Sql-server – INSERT INTO #temp taking 1000 times longer than SELECT INTO #temp

sql serversql-server-2008-r2

I am shredding an xml blob that is being passed to me and loading a temp table for further processing. One of the things I noticed while working through the process is that performing an INSERT INTO is taking like 20 minutes while doing a SELECT INTO is taking seconds. The DB statistics are up to date and we are running daily maintenance plans so not sure what is going on. I know that SELECT INTO bypasses the logs which would make it faster, but I as not assuming that the INSERT INTO would be so much worse.
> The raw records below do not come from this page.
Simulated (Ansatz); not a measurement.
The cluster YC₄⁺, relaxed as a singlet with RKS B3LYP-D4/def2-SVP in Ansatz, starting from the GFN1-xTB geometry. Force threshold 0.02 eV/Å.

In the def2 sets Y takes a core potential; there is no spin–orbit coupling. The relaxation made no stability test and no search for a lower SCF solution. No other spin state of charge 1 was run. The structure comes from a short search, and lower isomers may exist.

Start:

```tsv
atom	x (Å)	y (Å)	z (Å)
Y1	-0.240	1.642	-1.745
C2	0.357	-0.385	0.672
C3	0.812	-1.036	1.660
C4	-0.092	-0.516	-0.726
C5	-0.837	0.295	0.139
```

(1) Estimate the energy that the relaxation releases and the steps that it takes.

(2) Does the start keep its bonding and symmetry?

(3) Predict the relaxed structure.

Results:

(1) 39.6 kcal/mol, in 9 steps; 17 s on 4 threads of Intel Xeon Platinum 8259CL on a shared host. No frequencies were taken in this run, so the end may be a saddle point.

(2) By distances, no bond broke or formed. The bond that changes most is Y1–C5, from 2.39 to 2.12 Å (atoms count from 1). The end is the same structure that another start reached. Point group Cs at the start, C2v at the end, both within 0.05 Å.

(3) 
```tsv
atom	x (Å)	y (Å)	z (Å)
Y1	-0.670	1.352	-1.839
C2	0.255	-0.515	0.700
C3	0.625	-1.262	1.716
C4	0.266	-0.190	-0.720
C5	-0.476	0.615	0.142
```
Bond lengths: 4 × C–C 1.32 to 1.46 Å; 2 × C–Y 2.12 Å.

EDIT: Based on comments adding some more details

Why would the INSERT INTO be taking so much longer than the SELECT INTO for a temp table.

Query example below. I am shredding XML and inserting into a temp Table I have both the INSERT INTO and SELECT INTO commented out. The INSERT INTO for just 100 records is showing 382,000+ logical reads while the SELECT INTO is showing none.

;with cteScen AS (
SELECT    DENSE_RANK() OVER ( ORDER BY scenario_node ) AS scenario ,
        RANK() OVER ( PARTITION BY scenario_node ORDER BY scen_val ) AS level_order ,
        scen_val.value('text-value[1]',
                       'varchar(100)') AS 'scen_value' ,
        scen_val.value('(distribution/@id)[1]',
                       'int') AS 'dist'
FROM      @scenarioXML.nodes('/scenarios/scenario')
        AS scenario ( scenario_node )
        CROSS APPLY scenario.scenario_node.nodes('./values/value')
        AS x ( scen_val ))
--INSERT INTO #tmpTbl(Scenario, Level_Order, Scenario_Value, Distribution_ID)
Select top 100 *
--INTO #tmpTbl
From cteScen

Any thoughts?

Best Answer

There are a couple of connect items that might be relevant here.

An INSERT statement using XML.nodes() is very very very slow in SQL2008 SP1
Poor xml performance with table variable
Bad performance when inserting data from element-centric documents
INSERT from .nodes with element-based XML has poor performance on SP2 with x64

I have not been able to reproduce what you see with your query so I can not say for sure what is happening for you but one issue was that there was an eager spool step in the query plan that was not needed. That eager spool can be removed by using a trace flag in the first fixed versions of SQL Server. I am not sure if that is needed in later versions. The eager spool was in there "due to a general halloween protection logic". That might explain why you see the bad performance when you insert to an already existing table. If you have a look at the query plans for both your queries you should see the difference if that is the case.

There are also some workarounds suggested that you can try and I think you should try to specify the text node when you fetch text-value.

scen_val.value('(text-value/text())[1]', 'varchar(100)') AS 'scen_value' ,

If you don't do that SQL Server will aggregate all text values below text-value. For your XML you probably don't see a difference in the result but if text-value was a mixed content node with both text and sub nodes you would.

declare @XML xml = '
<root>
  <item>item text <subitem>sub item text</subitem>
  </item>
</root>'

select @XML.value('(/root/item)[1]', 'varchar(50)') as C1,
       @XML.value('(/root/item/text())[1]', 'varchar(50)') as C2

Result:

C1                           C2
---------------------------- ----------------------------
item text sub item text      item text